The fallacy of this theory lies in the fact that title to the land is not earned by a claimant under the homestead law until the required final proof is made by him. Section 2291 of the Revised Statutes of the United States, relating to acquisition of land as a homestead, in express terms requires, manifestly as one of the things to be done by a claimant in earning title, that after five years from the date of his original entry he must prove his required residence upon and cultivation of the land, make affidavit that no part of the land has been alienated, and that he will bear true allegiance to the *275government of the United States. “Then, in such case, he, she or they, if at that time citizens of the United States, shall be entitled to a patent.” It may be conceded in this case, though we do not so decide, that, by the doctrine of relation, the title of the government passes to the claimant as of the time of his making final proof and that such is the effect of the patent, though issued thereafter; but no authority has come to our notice, and we think there is none, holding that title passes from the United States to the claimant under the homestead law prior to the making of his required final proof. This is recognized as the law by the decision of this court in Bolton v. La Camas Water Power Co., 10 Wash. 246, 38 Pac. 1043. We think, therefore, that title to these lands was not earned by Moses and Henry and did not pass to them in any event until they made final proof in the year 1897, long after the passage of the act of 1884 withholding the power of alienation of such Indian homesteads for twenty-five years following the acquisition of title thereto.

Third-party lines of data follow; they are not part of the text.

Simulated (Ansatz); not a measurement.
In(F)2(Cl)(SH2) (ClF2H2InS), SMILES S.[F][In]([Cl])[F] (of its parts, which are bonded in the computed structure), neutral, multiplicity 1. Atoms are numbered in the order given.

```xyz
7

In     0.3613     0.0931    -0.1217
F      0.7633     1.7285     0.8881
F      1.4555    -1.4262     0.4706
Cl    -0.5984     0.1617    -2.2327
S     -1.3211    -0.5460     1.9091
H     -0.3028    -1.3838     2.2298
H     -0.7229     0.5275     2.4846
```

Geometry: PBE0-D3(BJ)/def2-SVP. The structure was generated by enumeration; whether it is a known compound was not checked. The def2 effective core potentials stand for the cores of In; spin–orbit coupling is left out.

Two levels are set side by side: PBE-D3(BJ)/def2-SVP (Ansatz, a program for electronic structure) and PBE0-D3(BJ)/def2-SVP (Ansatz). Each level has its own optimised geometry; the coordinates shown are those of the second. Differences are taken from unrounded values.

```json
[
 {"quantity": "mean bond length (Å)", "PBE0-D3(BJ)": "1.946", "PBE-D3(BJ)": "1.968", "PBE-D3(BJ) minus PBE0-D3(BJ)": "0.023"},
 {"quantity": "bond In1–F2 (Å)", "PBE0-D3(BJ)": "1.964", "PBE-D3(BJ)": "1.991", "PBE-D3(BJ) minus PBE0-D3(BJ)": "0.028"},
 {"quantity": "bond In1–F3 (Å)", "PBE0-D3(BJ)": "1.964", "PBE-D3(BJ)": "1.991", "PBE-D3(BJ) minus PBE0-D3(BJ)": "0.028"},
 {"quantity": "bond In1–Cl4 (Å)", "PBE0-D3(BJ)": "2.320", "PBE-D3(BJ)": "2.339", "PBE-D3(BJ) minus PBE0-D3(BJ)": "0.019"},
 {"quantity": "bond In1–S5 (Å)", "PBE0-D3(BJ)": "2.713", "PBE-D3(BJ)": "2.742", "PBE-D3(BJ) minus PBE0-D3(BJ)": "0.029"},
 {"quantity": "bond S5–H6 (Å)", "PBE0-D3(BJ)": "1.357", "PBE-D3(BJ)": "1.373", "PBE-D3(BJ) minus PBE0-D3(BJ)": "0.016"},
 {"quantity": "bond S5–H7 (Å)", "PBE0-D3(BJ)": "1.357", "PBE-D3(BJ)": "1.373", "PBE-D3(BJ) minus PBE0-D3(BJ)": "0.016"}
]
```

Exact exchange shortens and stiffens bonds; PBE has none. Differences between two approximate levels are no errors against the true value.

It seems to us that the decisions of this court in Frazee v. Spokane County, 29 Wash. 278, 69 Pac. 779, and Frazee v. Piper, 51 Wash. 278, 98 Pac. 760, are decisive of this branch of the case in respondents’ favor. Frazee and wife, Indians, made settlement upon an original homestead entry of land in March, 1883, and made final proof entitling them to patent therefor in May, 1890. In the meantime, the act of 1884 having been passed, it was held that they acquired title to their homestead under the act of 1884 prescribing the limit upon the power of alienation of such homesteads for a period of twenty-five years. It is true, as suggested by counsel for appellant, that they could not have earned and perfected their title by final proof before the passage of the act of 1884, in view of the fact that their original entry was less than five years prior to the passage of the act of 1884. We think, however, that the logic of those decisions is that the prescribed limit upon alienation in the act of 1884 would have been controlling, regardless of the fact that the original entry *276might have been made at a sufficiently early date to have enabled Frazee and wife to make final proof entitling him to the patent before the passage of the act of 1884. The controlling fact in these cases was, as we read them, that Frazee and wife did not make their final proof giving them the right to a patent prior to the passage of the act of 1884, regardless of the time when such proof could have been made. In Frazee v. Piper, at page 285, the court quoted with approval from the opinion of the Attorney General of the United States as follows:
“I am of the opinion that this act of 1884 was intended to be supplemental to and somewhat in modification of the act of 1875, and that its provisions apply to all entries made under the act of 1875 for which patents had not issued at the time the act of 1884 went into effect. Opinions of Attorneys General, vol. 19, p. 166.”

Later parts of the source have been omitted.